From the December 2012 issue

Martian shadows

February 2013: This Groundhog Day, remember that all shadows involve science — not rodents.
By | Published: December 21, 2012 | Last updated on May 18, 2023
bob_berman_2009
Get ready for the strangest of our national traditions.
 
Imagine if aliens arriving in the far future find a newspaper from our time and try to figure out Groundhog Day.
 
“Seems these humans held up a woodchuck at sunrise!” exclaims the first Vulcan. “If the animal saw its shadow, Earth’s storm systems grew. That’s what they believed.”

“And the length of winter revolved around the anxieties of a groundhog. He was apparently the nation’s spokes-rodent.”

“That’s still not the weirdest part. This ritual was held February 2. Don’t you see? That’s six weeks before the equinox, when spring begins in the Northern Hemisphere. So there had to be six more weeks of winter regardless of the shadow. Not to mention Pennsylvania’s cloud cover averages 69 percent in early February, rigging the dice for a shadowless outcome.”

Beyond the underfunded science of woodchuck neuroses, this brings up cool topics we missed when we last explored astro-shadows six years ago.

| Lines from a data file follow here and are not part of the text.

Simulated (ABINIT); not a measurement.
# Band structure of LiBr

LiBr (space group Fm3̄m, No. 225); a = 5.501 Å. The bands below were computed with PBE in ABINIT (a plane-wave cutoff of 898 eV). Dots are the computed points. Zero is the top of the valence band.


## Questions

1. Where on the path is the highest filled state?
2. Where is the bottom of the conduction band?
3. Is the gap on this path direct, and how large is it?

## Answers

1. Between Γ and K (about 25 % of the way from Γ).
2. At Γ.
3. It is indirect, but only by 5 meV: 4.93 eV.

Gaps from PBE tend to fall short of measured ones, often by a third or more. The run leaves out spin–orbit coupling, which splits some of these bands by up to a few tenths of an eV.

First off, February 2 is neither arbitrary nor unrelated to the cosmos. It is Candlemas, one of the year’s four “cross-quarter” days. Groundhog Day sits midway between the December solstice, when the Sun rises at its rightmost extreme, and the March equinox, when it’s due east.

Marking the halfway point of the seasons, a cross-quarter day provides a Stonehenge-like reference point. This was an important date for skywatching civilizations. But granted, adding groundhogs is pretty weird.

(As a side note, northern winter’s midpoint has now shifted a couple of days to February 4 because of Earth’s precessional wobble and the Gregorian calendar reform in the 16th century.)
 
All shadows are intriguingly packed with science — even if you’re not a woodchuck and it’s not February 2. Maybe the coolest is the shadow cast by our entire planet. It’s easy to observe, and it appears each clear day at sunrise and sunset.
 
Every clear evening at dusk, a dramatic blue-gray horizontal band sits on the eastern horizon. It’s not subtle, and it isn’t rare. Called the Twilight Wedge, it is nothing less than Earth’s shadow cast onto the atmosphere. Above the murky belt’s upper margin, a pink band (sometimes called the Belt of Venus) reveals where sunlight still streaks out into infinity.


GROUNDHOG DAY BRINGS UP COOL
TOPICS WE MISSED WHEN WE LAST
EXPLORED ASTRO-SHADOWS.


Earth’s dark umbral shadow projects into space for almost exactly 1 million miles (1.6 million kilometers). Tapering like a chopstick, it easily sweeps past the Moon at one-quarter that distance, though its width is down to just 5,400 miles (8,700km) at that point. We’ll next see it envelop the Full Moon on April 15 next year, like a reminder from the IRS. Any tax-evading lunar colonists would witness Earth totally blocking the Sun.

If astronauts ever venture more than a million miles from here, in any direction, they’ll see the Sun appear larger than Earth — meaning our planet can no longer fully block it. Eclipses cease to exist. Beyond that point, there’s no refuge from the fierce sunlight, our world being no more than a large black dot on the solar disk.

From the surface of Mars, the last transit of Earth across the Sun took place May 11, 1984. We never had a spacecraft there to photograph such a transit; even if they could have performed solar photography, the Viking landers stopped making contact with us in 1982.
 
The next Earth transit will happen November 10, 2084. Our world casts its shadow on Mars at intervals of 100.5, 79, 25.5, and 79 years, always in May or November, and then the entire sequence repeats itself. We’re currently in that longest possible transitless gap.

Also on Mars, all shadows are much crisper than they are here. They have harder edges thanks to the smaller-appearing Sun. This seldom-mentioned visual oddity would make the martian surface feel deeply alien. (Its salmon-colored sky boosts the weirdness factor, too.) By contrast, shadows on Mercury are twice as blurry as those on Earth. Those shadows are strange in the opposite way.
 
Do a groundhog impersonation and inspect your own shadow. Your ankles’ shadows have sharp edges. Newton used the “sharp-edged” business to argue that light is a stream of particles — if light were waves, he said, it would cast indistinct shadows. (Newton was both right and wrong because light can be a wave and a particle.)

But your head does cast a fuzzy-edged shadow. This isn’t a lingering effect from last night’s debauchery. It’s due to the longer distance to the ground from your head versus your ankles. After a few feet of shadow-travel, the Sun’s 1/2° apparent size becomes increasingly important. Your head’s blurry shadow edge is the zone where the Sun is partially eclipsed.

Punxsutawney Phil loves this kind of stuff. We might as well get on board.